HP, which pre-announced relatively happy results a couple of weeks ago when it said it was buying 3Com, came in exactly on target with earnings of $2.4 billion, or 99 cents a share, up 14%, on revenues of $30.8 billion, down 8.4% year-over-year from $33.6 billion.

And the company reiterated that it should do $29.6 billion to $29.9 billion this quarter and earn 90 to 92 cents a share. Its full-year outlook is for $118 billion-$119 billion and EPS of $4.25-$4.35.

In a statement CEO Mark Hurd, who still finds the economy “challenging” despite signs of recovery and projections of growth next year, said services, aided by HP’s EDS acquisition and so up 8% to $8.9 billion, drove the record profits but Hurd-style cost cutting had an awful lot to do with it too.

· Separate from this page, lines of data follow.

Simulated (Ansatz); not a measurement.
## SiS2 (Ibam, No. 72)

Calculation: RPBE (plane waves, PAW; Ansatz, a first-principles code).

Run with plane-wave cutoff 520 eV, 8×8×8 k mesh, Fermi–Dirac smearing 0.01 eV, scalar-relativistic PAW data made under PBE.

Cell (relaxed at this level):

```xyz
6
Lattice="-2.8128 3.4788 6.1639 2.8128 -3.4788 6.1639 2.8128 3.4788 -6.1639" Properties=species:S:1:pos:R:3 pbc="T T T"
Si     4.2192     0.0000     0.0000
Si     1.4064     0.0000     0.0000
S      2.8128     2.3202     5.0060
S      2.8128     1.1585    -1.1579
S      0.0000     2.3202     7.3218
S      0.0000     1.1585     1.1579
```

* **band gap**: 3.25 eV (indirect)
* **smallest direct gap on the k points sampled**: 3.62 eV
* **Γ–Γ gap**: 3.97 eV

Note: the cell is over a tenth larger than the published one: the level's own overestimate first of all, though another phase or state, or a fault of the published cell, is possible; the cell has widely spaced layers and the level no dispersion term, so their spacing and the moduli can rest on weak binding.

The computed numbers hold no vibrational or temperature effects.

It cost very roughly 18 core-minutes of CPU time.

He expects to outperform the market because of HP’s scale and range of offerings. But then he also expects to make further cuts on the services side already down 19,000 jobs while still hiring on the sales side.

Although services increased 8% to $8.9 billion in Q4 all of HP’s units were off big time.

PCs were down 12% to $9.9 billion despite an 8% increase in shipments; printers were down 15% to $6.5 billion; software was off 16% to $967 million; and servers and storage were down 17% to $4.2 billion for total annual revenues of $114.6 billion, down 3% year-over-year.

HP, like everybody else, has been having its biggest problems in EMEA, Europe actually, where Q4 revenues were off 17% to $11.7 billion. The Americas were only off 3% to $13.6 billion and Asia was down a merely 1% to $5.4 billion. Hurd said European uncertainties were holding HP back from tickling its 2010 projections more. Europe’s performance, he said, wasn’t consistent enough to call a bottom there. Things are too spotty.

HP revenues were up ~20% in China; the other BRIC countries were down 4%. The 3Com acquisition is expected to burnish HP’s revenues out of China. HP is currently getting 40% of revenues from the US and China.

HP’s printer gold mine, which has been looking a bit tarnished the last few quarters, underperformed for want of goods in Q4. It was up 1.4% last quarter on the earnings side and experienced a 20% drop in shipments but Hurd is expecting double-digit growth this quarter even if inventory hasn’t quite caught up yet.

HP claims to be tops in the US enterprise PC market, Dell’s sweet spot, with double-digit year-over-year share gains despite the absence of revival.

The company has boosted its share buy-back budget to a hefty $12 billion, up 3x.